Residents of this parallel universe start thinking that maybe you’re not a visionary from another dimension after all, but an escaped lunatic. Suspicions are only increased when you use glass bottles stoppered with cork bark to contain your new invention. Why would any sane person choose a vessel so heavy, inflexible and breakable, and then seal it with an unreliable bung?

Their final proof of your delirium comes when you start describing something called appellations. You explain that this wine stuff is infinitely varied according to where it’s grown. That means that only a handful of locations are capable of creating sublime quality while the other 99% compete with each other for a barely profitable middle ground. This needs to be codified in law, you argue to the men in white coats, to ensure that consumers know exactly what they are getting. Appellations should be named after local place names with no intrinsic meaning, you protest as they pin you to the floor. There must be lengthy, bureaucratic documents imposing all manner of seemingly petty conditions, you scream – but it’s too late, and the sedative knocks you out.

Put like this, wine does indeed sound somewhat eccentric, but to abandon the concept of terroir would be to lose the soul of wine, the very thing that makes it so fascinating. Yet if wine is slightly mad, then the appellation system must be the full mouldy cellar of barrel-fermented insanity. All across the world, decades of compromise and tinkering have resulted in rules that range from quirky to outright bonkers.

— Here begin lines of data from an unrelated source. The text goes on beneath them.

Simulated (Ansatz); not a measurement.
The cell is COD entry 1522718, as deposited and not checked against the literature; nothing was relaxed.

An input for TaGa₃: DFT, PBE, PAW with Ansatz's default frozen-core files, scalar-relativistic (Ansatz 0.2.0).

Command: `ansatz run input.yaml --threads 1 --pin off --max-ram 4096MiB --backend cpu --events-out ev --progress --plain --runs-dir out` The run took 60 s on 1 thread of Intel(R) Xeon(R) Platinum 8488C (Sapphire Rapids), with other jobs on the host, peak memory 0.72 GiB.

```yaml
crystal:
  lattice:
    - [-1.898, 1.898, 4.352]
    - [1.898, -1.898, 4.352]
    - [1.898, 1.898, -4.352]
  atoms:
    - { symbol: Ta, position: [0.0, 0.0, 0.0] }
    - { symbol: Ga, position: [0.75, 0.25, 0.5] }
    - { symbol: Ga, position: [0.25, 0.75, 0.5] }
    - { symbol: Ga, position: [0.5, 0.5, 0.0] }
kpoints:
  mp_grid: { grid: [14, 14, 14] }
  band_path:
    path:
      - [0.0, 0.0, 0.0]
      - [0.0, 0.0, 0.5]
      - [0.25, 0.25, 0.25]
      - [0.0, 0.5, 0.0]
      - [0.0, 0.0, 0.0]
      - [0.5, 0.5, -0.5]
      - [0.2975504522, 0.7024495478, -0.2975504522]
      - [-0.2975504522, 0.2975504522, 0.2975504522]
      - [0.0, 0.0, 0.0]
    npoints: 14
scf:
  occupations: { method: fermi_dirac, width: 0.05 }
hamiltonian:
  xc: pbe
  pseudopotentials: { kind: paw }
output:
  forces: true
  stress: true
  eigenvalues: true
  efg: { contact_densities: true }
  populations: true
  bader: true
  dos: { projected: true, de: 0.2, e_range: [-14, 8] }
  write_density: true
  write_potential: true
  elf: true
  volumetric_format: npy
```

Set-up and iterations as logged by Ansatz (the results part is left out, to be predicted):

The Bordeaux Supérieur appellation, for instance, requires white wines to have at least 17 grams per litre of residual sugar. Champagne has a special dispensation making it the only appellation that doesn’t have to state the words ‘appellation côntrolée’ on the label. When natural winemaker Oliver Cousin printed the word Anjou on his declassified Vin de Table, he was prosecuted by the appellation authorities.

Nor is it just France. There are examples all around the world of appellations prohibiting supposedly poor-quality varieties or obligating a certain ageing period in oak or requiring pagan chants to be recited during bottling. Probably.

So if we want to protect terroir, what would Appellation Utopia Côntrolée be like? Ideally, the boundaries would be defined strictly by soil type, although in reality that would result in so many subdivisions as to be impracticable. Deciding grape variety permissions should be easier, because surely they all have potential for greatness these days, so there should be no restrictions. Apart from hybrids, perhaps.

Okay, maybe we need to form a panel of local winemakers to determine this sort of thing. They could also be the tasting panel to agree a representative style for the appellation – although reaching consensus among rival producers is frankly impossible. Besides, we wouldn't want to restrict innovation. Perhaps some independent adjudicators should be brought in. But now there’s the question of how to fund this increasingly bloated operation ...

It may be exasperating, but when the alternative is no wine at all, then perhaps the madness of our own vinous universe isn't so bad.